Proudly Serving the Community of
Sun City in Huntley
 

Friend, mentor, community leader remembered

By Chris La Pelusa

Jim with his granddaughter Robin from Los Almos, NM. (Photos provided by Pamela Roberts)

Jim with his granddaughter Robin from Los Almos, NM. (Photos provided by Pamela Roberts)

When I learned that Jim Roberts passed away, it was like a scene from 23 years ago. I was in my parents’ kitchen, talking to my mother while digging around their refrigerator for a rod of string cheese. My mother was on the phone with my father doing the thing that women do so well: swinging two conversations at once (me here, him there). There we all were, my father on his way home from work, me standing in front of her saying, “Mom, can I have this?” and my mom in the middle of it all. Such is the way of family, no? And such is the circumstance we most often find ourselves in when news of any sort enters our lives.

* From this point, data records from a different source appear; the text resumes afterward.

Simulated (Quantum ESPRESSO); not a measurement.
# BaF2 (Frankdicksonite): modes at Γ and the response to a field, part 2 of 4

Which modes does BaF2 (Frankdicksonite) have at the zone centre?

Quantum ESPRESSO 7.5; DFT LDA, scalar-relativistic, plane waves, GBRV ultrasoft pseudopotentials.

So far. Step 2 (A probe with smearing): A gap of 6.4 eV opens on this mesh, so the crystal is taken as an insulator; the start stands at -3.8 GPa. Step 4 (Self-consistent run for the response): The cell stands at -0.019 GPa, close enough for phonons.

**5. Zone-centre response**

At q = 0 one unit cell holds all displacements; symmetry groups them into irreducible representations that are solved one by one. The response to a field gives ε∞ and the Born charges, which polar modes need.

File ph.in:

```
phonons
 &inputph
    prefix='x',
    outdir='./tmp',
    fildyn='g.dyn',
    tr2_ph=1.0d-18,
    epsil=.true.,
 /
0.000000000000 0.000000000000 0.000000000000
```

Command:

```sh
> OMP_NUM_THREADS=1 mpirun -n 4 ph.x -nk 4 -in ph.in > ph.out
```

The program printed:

Jim puts the finishing touches on a wooden toy he made with the Woodchucks.

Jim puts the finishing touches on a wooden toy he made with the Woodchucks.

The reason I started with this story is simple. I think Jim would have appreciated it; a family simply being a family in the most ordinary of ways.

This edition of the Sun Day is dedicated to and in memory of James “Jim” L. Roberts because he was a unanimous friend, a local mentor known for his good council, and a community leader. But rather than going the normal route and covering Jim’s passing with a feature story, I wanted to focus more on his life and what he meant to his friends, community, and peers in their own words. On the pages that follow, you will find just this: letters written by some of Jim’s relations within the Sun City Community.

When I consider the many things that Jim was in life, a caring family man, a dear friend, the Community’s Governing Board President, a former Woodchucks’ President and constant member, and the former head of the Boy Scouts of America, among so many others, I see one underlying theme: he was a man of establishment, or, more actually, he was an establisher, which, if I were in a position to bestow honor on anyone (something I feel I am not qualified to do by any stretch), it would be the highest honor I could give because anyone who helps someone or something stand on its own is a fine person indeed. Fish for a man, and he will eat for a day. Teach a man to fish, and he will eat for a lifetime, so the proverb goes. This is what Jim did for my wife and me.

At the Celebration of Life held in memory of Jim at Drendel Ballroom a few weeks ago, Sun City Community Association Executive Director Bill Pennock said that Jim’s prints were left all over this community. As this is true for the community, it is also true for the Sun Day.

Not long after I got the idea for the Sun Day, I proposed the idea to Jim. This being a free enterprise, I knew I could just start the paper, and one day it would appear in your mailboxes without anyone’s blessing. But that’s not the way I do things. With my own family living in the community, I wanted to make right by the people who lived here, and if there was one person to ask about the paper’s viability in Sun City, it was Jim. I had known Jim for a few years by this point—first through my father (who was a close friend of Jim’s) and then through my own relations—and knew that as the Governing Board President, he would provide me with the best possible council, of which I held in high enough esteem that if Jim were to have said starting the paper in Sun City was not a good idea, I wouldn’t have.

I first proposed the idea to Jim over the phone, and he immediately had a position: The paper was a good idea, but there were things to consider to do it right. When we met for lunch a week later to discuss the idea in detail, Jim came with a list of notes (which I still have in a file labeled SUN DAY PRELIM). This list of notes became my roadmap of sorts, which I followed to the T. It detailed the pros and cons of a newspaper in Sun City, working relations with previous newspapers dedicated to the community, a list of people who should be notified (in order), among several other key points that would ensure the paper would be successful and, most important, beneficial. What I must stress about Jim’s notes and all his council he provided was that first and foremost on his mind was the community and exactly how the Sun Day could benefit it.

On a personal level, through providing that early council, Jim helped establish a better life for my wife and me. He helped us achieve an opportunity. Until the Sun Day, things were rough. They still are, but we’re on the road to something better. Whether that will ultimately come directly through the Sun Day, I don’t know, but I’m happy to say that Jim laid one of the first stones.